LuxCo then deferred the case to the Tribunal. Besides its initial arguments, LuxCo stressed that the ATC was binding on the LTA, as all conditions for its validity had been satisfied. The decision of the head of the LTA to deny its application therefore violated the principles of legitimate expectations, good faith and legal certainty. Regarding the arm's length interest rate and the determination thereof in the range, LuxCo recalled that under the OECD TP Guidelines, if the range comprises results of relatively equal and high reliability, it could be argued that any point in the range satisfies the arm's length principle7. Therefore, it could be concluded that any point within the range represents an arm's length interest rate for the Loan. Regarding the LTA's argument that the pricing of the PPL could not comply with the arm's length principle absent any proportional remuneration of the equity, LuxCo pointed out that such reasoning can only be erroneous: if LuxCo had chosen to rely on a fixed interest loan instead of a PPL, this would have resulted in a significantly higher interest charge than under the PPL. Thus, not only would it not have been able to pay a dividend, but it would also have made a significant loss, which demonstrates its interest in relying on the PPL rather than on a fixed interest loan.

Decision of the Tribunal

The Tribunal confirmed LuxCo's arguments, in particular that:

  • the ATC has a binding effect on the LTA even if it was issued subject to certain reservations, as long as these are satisfied;
  • the only questionable reservation in the case at hand was the compliance with the arm's length principle of the yield under the PPL. The debt/equity ratio as well as the interest qualification of the payments under the PPL were clearly set out in the application for the ATC, and have been definitely endorsed by the LTA;
  • the TP analysis provided an arm's length range of 7.26% to 10.71%;
  • pursuant to the OECD TP Guidelines, any point in the range satisfies the arm's length principle; and
  • the rate of 9.81% is hence justified, absent any detailed objections by the LTA.

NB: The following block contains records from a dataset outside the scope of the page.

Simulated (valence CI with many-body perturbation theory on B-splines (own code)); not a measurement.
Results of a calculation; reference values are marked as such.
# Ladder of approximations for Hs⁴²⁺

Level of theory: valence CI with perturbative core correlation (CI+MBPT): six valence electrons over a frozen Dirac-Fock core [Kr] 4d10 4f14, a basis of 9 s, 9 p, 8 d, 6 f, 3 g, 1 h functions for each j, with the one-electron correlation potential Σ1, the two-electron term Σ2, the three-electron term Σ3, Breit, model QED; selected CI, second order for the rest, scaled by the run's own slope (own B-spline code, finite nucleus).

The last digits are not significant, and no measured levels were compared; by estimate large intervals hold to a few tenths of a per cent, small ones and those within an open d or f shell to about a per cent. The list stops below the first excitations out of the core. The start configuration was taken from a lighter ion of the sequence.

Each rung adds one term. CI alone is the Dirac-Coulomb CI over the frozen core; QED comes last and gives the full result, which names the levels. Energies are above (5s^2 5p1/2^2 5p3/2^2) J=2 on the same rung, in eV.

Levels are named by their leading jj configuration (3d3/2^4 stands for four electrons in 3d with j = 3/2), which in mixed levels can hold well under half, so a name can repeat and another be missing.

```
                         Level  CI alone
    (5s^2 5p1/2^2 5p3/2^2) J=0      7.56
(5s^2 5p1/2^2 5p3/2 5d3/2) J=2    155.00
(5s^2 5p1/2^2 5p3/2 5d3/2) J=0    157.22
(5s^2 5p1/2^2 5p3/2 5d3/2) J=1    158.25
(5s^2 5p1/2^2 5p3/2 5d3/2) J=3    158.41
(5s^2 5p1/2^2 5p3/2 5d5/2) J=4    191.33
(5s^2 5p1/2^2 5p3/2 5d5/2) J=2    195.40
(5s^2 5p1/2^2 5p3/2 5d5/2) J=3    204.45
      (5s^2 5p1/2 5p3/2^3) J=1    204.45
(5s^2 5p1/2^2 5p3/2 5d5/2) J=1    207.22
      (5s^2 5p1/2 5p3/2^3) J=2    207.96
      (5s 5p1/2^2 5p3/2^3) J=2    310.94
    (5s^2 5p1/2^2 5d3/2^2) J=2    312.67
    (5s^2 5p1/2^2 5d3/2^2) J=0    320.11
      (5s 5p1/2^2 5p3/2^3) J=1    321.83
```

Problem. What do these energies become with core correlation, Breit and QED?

The Tribunal implicitly dismissed the LTA's argument that the yield would not be arm's length in the absence of a proportional distribution to the shareholder, and decided that the LTA's decision had been taken in violation of the terms of the ATC. Hence, it declared the appeal justified and reversed the decision of the LTA so that no withholding tax applied.


The judgment is one of the few major transfer pricing decisions in Luxembourg case law, and has the merit to provide further legal certainty as to the application of the arm's length principle to PPLs. The outcome seems fully justified, as it confirms the use of OECD compliant methodologies and relies on the OECD Transfer Pricing Guidelines. However, the case also illustrates the increased scrutiny of the LTA regarding compliance with the arm's length principle, and the need to provide appropriate transfer pricing documentation on controlled transactions.

As a takeaway, one can conclude that one possible way to justify the interest rate under a PPL is to compare it with the arm's length interest accrued under a similar fixed interest loan within the same period. Regarding such a fixed interest rate, any value within the arm's length range should satisfy the arm's length principle as long as the range comprises results of relatively equal and high reliability.


1. Administrative Tribunal of Luxembourg, 4th chamber, case n° 43264 dated 13 July 2021.

2. Since the publication of the OECD's transfer pricing guidelines for financial transactions (https://www.oecd.org/tax/beps/oecd-releases-transfer-pricing-guidance-on-financial-transactions.htm), the debt/equity ratio of a company must be justified on a case-by-case basis.

3. See § 29a of the Luxembourg General Tax Law (Abgabenordnung – "AO").

4. See Circular Letter of the head of the LTA n° 56/1 and 56bis/1 dated 27 December 2016 on companies pursuing intragroup financing activities.

5. Pursuant to the Luxembourg tax procedure, the LTA must inform the taxpayer in advance in case it intends to deviate in the tax assessment from the filed tax returns in order to allow the taxpayer to share his views. See § 205 AO.

6. Pursuant to the Luxembourg tax procedure, taxpayers who wish to contest their tax assessment must first lodge a complaint before the head of the LTA. See § 228 AO.

7. OECD Transfer Pricing Guidelines for Multinational Enterprises and Tax Administrations, July 2017, Chapter III, 3.62.

The content of this article is intended to provide a general guide to the subject matter. Specialist advice should be sought about your specific circumstances.